Trombone champ makes a hit video game of an unlikely instrument

Over the past week, Trombone Champ has become an unlikely gaming phenomenon, with fans posting clips of their fraught attempts to play the tunes on social media. (Photo: NYTimes)
Backstage at the Royal Festival Hall, one of London’s grandest classical music venues, James Buckle, the bass trombonist for the Philharmonia Orchestra, braced himself to do something he had never done before: play the familiar opening of Beethoven’s Fifth Symphony.اضافة اعلان

Trombone players usually spend most of the symphony waiting in silence at the back of the orchestra, only getting the chance to play in a piece’s final euphoric movement. But thanks to the popular new video game Trombone Champ — a sort of Guitar Hero for brass players — Buckle was having a go at the exhilarating opening, as if he were one of the first violins. “I have to admit I’m a bit excited,” he said.

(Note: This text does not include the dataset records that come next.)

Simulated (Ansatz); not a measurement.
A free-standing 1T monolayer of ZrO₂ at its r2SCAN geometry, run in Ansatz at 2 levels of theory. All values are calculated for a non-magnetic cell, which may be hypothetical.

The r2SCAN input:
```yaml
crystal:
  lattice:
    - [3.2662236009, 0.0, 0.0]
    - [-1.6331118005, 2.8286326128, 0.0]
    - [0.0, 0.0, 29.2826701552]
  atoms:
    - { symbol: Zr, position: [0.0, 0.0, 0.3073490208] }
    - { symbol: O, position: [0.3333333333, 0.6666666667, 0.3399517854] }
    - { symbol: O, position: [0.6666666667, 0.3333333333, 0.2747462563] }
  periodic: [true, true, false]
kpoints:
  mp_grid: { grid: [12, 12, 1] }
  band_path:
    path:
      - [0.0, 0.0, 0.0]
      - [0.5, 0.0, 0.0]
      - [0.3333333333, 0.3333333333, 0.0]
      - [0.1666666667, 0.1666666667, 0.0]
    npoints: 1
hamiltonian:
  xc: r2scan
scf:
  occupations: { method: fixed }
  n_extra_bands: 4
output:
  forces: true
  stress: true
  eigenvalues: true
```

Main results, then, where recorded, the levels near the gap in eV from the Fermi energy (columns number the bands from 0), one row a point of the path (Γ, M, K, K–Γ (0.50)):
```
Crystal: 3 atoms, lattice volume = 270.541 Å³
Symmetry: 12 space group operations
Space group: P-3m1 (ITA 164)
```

Buckle, 29, who gamely agreed to test out Trombone Champ last weekend, gripped a mouse for changing the pitch of the virtual trombone, placing his left hand on the laptop’s space bar, which he would hit to play notes.

Then, the game began. As a flurry of notes flitted across the screen, Buckle desperately tried to keep up. But what came out of the speakers was less a Beethoven masterwork than an out-of-tune mess.

“It sounds like me warming up!” Buckle said.

As the melody ended, Buckle leaned back, grinning. “This is going to sound really sad,” he said, “but it felt genuinely great getting to play that”.

Over the past week, Trombone Champ has become an unlikely gaming phenomenon, with fans posting clips of their fraught attempts to play the tunes on social media.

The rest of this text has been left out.